Through this model, countries like Bangladesh supply fabric for European fashion brands, and Vietnam assembles smartphones for markets in South Korea and North America, according to the World Bank.

Over half of global trade is now conducted through GVCs, with participation particularly increasing in lower-middle-income countries.

The benefits are well-documented: GVC involvement accelerates productivity, spurs job creation, and often leads to better wages and working conditions as firms strive to meet international standards.

However, this progress is now under threat from growing trade-policy fragmentation.

Country-by-country trade deals risk undermining the Most Favored Nation (MFN) principle, a cornerstone of the global trading system since 1947 under the General Agreement on Tariffs and Trade.

MFN ensures equal market access for all 163 members of the World Trade Organization, a principle that has underpinned the growth of GVCs by ensuring predictability and fairness.

While preferential trade agreements, such as the US-Mexico-Canada Agreement, the Comprehensive and Progressive Agreement for Trans-Pacific Partnership, and the Regional Comprehensive Economic Partnership, can reduce barriers, they also introduce complications.

When countries are not included in such agreements, they may attempt to route exports through third countries to gain access, prompting the introduction of complex rules of origin.

Verifying the origin of goods is relatively straightforward for products like steel, but becomes complex for multi-sourced items like smartphones.

These rules of origin raise compliance costs for firms, which must revise internal processes, train staff, and hire external experts.

Customs authorities, in turn, face heavier operational demands including investigations, cooperation, and audits, according to the World Bank.
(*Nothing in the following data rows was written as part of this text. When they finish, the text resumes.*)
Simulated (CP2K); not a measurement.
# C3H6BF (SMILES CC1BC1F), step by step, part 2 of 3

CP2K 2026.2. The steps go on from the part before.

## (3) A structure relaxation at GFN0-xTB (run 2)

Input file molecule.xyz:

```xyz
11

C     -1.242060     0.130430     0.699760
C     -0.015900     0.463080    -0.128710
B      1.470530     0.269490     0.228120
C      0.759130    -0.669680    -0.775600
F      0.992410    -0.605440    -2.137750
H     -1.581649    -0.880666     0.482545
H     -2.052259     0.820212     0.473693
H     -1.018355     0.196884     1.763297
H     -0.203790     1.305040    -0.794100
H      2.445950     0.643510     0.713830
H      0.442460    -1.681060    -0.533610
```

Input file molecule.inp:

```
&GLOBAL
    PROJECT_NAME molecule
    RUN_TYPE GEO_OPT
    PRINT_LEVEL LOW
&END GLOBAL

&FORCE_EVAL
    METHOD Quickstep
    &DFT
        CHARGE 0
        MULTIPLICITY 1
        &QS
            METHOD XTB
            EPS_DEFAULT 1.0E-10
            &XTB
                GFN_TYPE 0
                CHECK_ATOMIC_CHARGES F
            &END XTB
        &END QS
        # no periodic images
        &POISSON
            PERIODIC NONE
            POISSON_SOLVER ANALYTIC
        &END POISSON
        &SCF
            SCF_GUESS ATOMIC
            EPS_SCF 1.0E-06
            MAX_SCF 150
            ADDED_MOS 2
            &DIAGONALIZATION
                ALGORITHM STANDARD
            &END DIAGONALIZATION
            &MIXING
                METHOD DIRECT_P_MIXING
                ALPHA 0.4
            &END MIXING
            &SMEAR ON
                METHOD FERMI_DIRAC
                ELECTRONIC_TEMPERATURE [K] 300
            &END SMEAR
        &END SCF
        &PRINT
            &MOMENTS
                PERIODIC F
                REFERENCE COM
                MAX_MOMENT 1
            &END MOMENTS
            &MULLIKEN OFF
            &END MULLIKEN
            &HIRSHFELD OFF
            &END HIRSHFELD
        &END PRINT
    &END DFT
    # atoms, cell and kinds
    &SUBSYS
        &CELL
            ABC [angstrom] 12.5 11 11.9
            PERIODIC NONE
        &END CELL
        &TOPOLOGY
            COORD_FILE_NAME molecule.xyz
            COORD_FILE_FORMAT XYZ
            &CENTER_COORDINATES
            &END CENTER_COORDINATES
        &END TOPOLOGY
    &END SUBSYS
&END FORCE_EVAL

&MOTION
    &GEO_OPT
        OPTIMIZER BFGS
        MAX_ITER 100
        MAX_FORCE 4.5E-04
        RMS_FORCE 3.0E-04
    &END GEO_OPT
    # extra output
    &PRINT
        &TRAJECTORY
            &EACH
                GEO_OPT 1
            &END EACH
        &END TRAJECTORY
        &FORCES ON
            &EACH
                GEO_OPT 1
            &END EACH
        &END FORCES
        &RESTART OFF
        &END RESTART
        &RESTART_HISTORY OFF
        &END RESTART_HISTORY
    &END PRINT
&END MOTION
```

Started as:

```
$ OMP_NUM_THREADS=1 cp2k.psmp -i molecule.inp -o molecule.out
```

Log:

The World Bank estimates that rules-of-origin compliance costs represent about 4.5% of the customs value of goods traded under preferential agreements.

This poses particular challenges for small and medium-sized enterprises (SMEs), which often lack the scale and resources to meet these requirements, potentially leading to reduced participation in GVCs and greater market concentration.


Moreover, high compliance costs increase the temptation to bypass rules.

A 1% increase in the preference margin, the difference between preferential and standard tariff rates, leads to a 0.39% increase in attempts to use preferential rates, according to recent data by Gonciarz and Verbeet (2025).

After nearly eight decades of trade built on non-discrimination, rising tariffs, complex rules, and fragmented policies could reverse hard-won gains for developing economies, undermining the very poverty-reducing potential that made GVCs a vital engine for global development.